Then we are informed by one Arab that Caliph Abdal-la Mamoun, the opener of the great pyramid, was the son of Haroun-al Raschid, of the "Arabian Nights Entertainments," and the contemporary of Charlemagne.

That which appears probable is, that the Saracens began on the north side, as reported by tradition to have been that by which the Romans had once entered; but that, while the latter, and any other previous visitors, had been content with the descending passage to the subterranean chamber, the former were the first to penetrate by the gallery to the king's chamber. One of the Arab stories of the opening is thus related by Ibn Abd Al Hokm :

"After that Al-Mamon the caliph entered Egypt, and saw the pyramids. He desired to know what was written within, and therefore would have them opened. They told him it could not possibly be done. He replied, I will have it certainly done.' And that hole was opened for him, which stands open to this day, with fire and vinegar. Two smiths prepared and sharpened the iron and engines which they forced in; and there was a great expense in the opening of it. The thickness of the wall was found to be 20 cubits; and when they came to the end of the wall behind the place they had dug, there was a pot of green emeralds. In it were a thousand dinars very weighty; every dinar was an ounce of our ounces. They wondered at it, but knew not the meaning of it. Then Al-Mamon said, 'Cast up the accounts. How much has been spent in making the entrance?' They cast it up, and lo! it was

the same sum which they found; it neither exceeded, nor was

defective."

On the other hand, Macrizi declares that the Caliph Mamoun was only forty-nine days in Egypt altogether; a time utterly short of that required by the Arab stories. Denys, the old traveller of the twelfth century, would surely have mentioned some facts of the wonders of the interior, had they reached him at Cairo. He does narrate something; for, said he, "We looked in at an opening which was made in one of the edifices, and which is 50 cubits deep." His idea of a cubit may be seen from his giving the height of the pyramid 250 cubits, and the base 500. De Sacy is justified in saying that "he could not have neglected to make mention of a discovery so important, and which would have refuted completely the fable of the granaries of Joseph;" an opinion cherished at that period. He concludes that" the opening of the Great Pyramid is more ancient than the journey of Mamoun in Egypt."

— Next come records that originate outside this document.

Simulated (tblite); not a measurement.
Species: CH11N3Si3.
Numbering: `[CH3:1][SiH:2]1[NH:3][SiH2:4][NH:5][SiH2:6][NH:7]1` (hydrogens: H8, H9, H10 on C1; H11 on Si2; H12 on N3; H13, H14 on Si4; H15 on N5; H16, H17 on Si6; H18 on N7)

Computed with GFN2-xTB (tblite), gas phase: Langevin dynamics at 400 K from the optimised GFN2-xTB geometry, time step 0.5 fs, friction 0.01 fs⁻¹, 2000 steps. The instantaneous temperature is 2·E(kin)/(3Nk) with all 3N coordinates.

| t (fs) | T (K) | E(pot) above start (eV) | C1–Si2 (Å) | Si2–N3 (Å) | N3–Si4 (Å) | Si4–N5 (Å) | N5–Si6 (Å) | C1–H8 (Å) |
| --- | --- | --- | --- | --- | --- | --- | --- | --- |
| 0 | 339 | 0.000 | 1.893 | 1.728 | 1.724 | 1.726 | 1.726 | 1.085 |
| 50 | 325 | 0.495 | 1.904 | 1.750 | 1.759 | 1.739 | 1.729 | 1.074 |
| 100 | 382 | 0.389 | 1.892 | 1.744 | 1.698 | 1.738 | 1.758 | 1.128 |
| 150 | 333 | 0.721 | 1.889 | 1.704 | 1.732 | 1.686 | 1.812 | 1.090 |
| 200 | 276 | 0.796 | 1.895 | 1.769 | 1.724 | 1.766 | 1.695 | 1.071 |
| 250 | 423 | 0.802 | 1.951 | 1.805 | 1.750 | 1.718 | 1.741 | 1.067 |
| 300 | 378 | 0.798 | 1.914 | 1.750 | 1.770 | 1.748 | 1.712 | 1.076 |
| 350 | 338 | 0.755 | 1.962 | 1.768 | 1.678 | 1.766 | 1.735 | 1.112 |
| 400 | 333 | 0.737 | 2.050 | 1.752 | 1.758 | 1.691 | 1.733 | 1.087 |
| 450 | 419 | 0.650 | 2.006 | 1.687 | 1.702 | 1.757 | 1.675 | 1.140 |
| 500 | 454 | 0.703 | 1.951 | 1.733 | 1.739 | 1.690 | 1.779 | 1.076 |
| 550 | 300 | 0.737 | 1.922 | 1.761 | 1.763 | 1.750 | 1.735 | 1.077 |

Whoever forced an entrance failed to strike the right spot, though a way to the Descending Passage was obtained by the removal of obstructing stones. The present entrance is 47 feet above the base, and by the fifteenth or sixteenth step. One may ride up to it on the vast mass of rubbish in front. It is there the visitor is met by the sheik and his tribe, when a treaty is made as to charges for attendants. The standing tariff is about four shillings for each man, and two men are the minimum for a person, while a larger douceur is expected by the venerable chief.

When Sandys was there, in 1610, the difficulties of an entrance were greater than at present. It is now as it then was, "full of rubbidge." But we have no stories in this day of men going in, and coming up again some thirty miles off.

His experience at the entrance is thus detailed :-" In this our Janizaries discharged their harquebuses, lest some shuld haue skulkt within to haue done us mischiefe, and guarded the mouth whilst we entred, for feare of the wilde Arabs."

THE PASSAGES.

Although the entrance was supposed to have been made by a Mahometan Caliph, this singular passage occurs in Strabo: "On high, as it were, in the midst between the sides, there is a stone which may be removed, which being taken out there is a shelving entrance leading to the tomb." He is careful in another place to add, "This entrance was kept secret." When Greaves came to this shelving passage, in 1637, there was no ready access. "We hire Moors," wrote he, "to open the passage, and to remove the sand, before we can enter into the pyramid." The travellers are now too numerous, and their bakshish is too acceptable, to have the sand difficulty; though they have, like Bèlon, of Mans, in 1554, to enter it with candles, and go "after the manner of serpents."

It is no easy walking or groping, though one has not to contend, as Greaves had, "with many large and ugly bats, a foot long." The descent is pretty steep, and the way is both narrow and low. The width is 41 or 42 inches, and the height 47 inches. After proceeding downward for 63 feet, the groper changes his posture for the Ascending Passage, at a similar slope for 124 feet; but which is about the same size as the other, though Jomard has it 43 inches wide, and Caviglia, 42. At its summit there are two passages :-one, the horizontal, 109 feet long, 41 inches wide, 43 or 44 high, leads to the Queen's

Chamber; but the other, still ascending in the slope, is the celebrated Grand Gallery. A yellowish-looking marble lines the passages. The term Syringe, of Greek derivation, has been used by foreigners to express levels or narrow subterranean passages. The passage to the south from the Subterranean Chamber is 52 feet long, 2 broad, 2 high.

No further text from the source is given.